Mr Cushnahan, who lives in the Trimley area, said: “Trimley is a close-knit community and people still talk about it today. People don't forget. The impact is still there 10 years on. A lot of people still talk about it.

“If there's a murder of a young girl anywhere in the country someone in the village always remembers the murder of Victoria Hall.

“If police ever find someone for the murder I think it would certainly bring closure for the family.

“If there is someone out there that has any information, I would urge that person to contact the police.

“I still believe the answer to the case is a local one.”

Although many of the officers on the inquiry were very experienced professionals, the case affected them deeply.

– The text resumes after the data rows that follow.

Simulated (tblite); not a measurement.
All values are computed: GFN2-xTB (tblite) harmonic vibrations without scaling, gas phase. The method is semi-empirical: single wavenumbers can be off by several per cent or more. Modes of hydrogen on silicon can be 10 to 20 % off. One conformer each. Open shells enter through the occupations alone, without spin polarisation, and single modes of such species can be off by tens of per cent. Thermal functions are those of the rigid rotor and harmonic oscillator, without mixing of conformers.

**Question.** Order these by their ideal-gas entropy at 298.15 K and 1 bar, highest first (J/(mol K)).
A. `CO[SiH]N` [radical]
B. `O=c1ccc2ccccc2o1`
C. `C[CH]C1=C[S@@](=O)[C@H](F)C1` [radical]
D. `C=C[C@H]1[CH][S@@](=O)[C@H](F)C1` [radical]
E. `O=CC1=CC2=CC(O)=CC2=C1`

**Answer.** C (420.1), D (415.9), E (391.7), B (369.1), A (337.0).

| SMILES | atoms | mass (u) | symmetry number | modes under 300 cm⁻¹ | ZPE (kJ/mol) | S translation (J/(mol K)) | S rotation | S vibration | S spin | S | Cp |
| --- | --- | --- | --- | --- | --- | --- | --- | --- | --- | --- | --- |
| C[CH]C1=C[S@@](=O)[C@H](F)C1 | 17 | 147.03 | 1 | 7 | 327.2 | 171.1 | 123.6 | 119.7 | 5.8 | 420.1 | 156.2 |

Mr Cushnahan, 57, said: “The inquiry team gave their all - they absolutely gave their all to bring about a result.

“We were very, very disappointed that we were not able to bring the inquiry to a conclusion.

“You are even more devastated when someone has not been brought to justice for the murder.”

Although Mr Cushnahan had retired by the time Steve Wright murdered five Ipswich prostitutes in late 2006, he was drafted in as a civilian to help with the inquiry.

Wright's name also came up in relation to the Victoria Hall investigation, although Mr Cushnahan stressed there is no evidence to suggest the serial killer was involved with her death.

At the time Wright also lived in Trimley.

Mr Cushnahan said: “Steve Wright is on the Victoria Hall database. We had many lines of inquiry, changing by the week. One of the early lines was trying to trace a vehicle that followed a young woman the night before Victoria went missing.”

A partial registration was given to police. All the vehicles in the area which contained the partial registration were located through the police national computer. Wright's was one of them, but he was never questioned.

Mr Cushnahan said: “There was no reason to see him. At the time there were thousands of lines of inquiry. There was no evidence to suggest we should have followed it up.

“The database contained well over 12,000 names and it still remains the biggest inquiry Suffolk police has every conducted. It still surpasses the Steve Wright murders.

“It was a very, very thorough investigation, but with limited evidence to work with it was always going to be very, very difficult.

“No matter what angle we explored we had little in the way of good, hard evidence. We had no scene witnesses and very, very little forensic evidence.”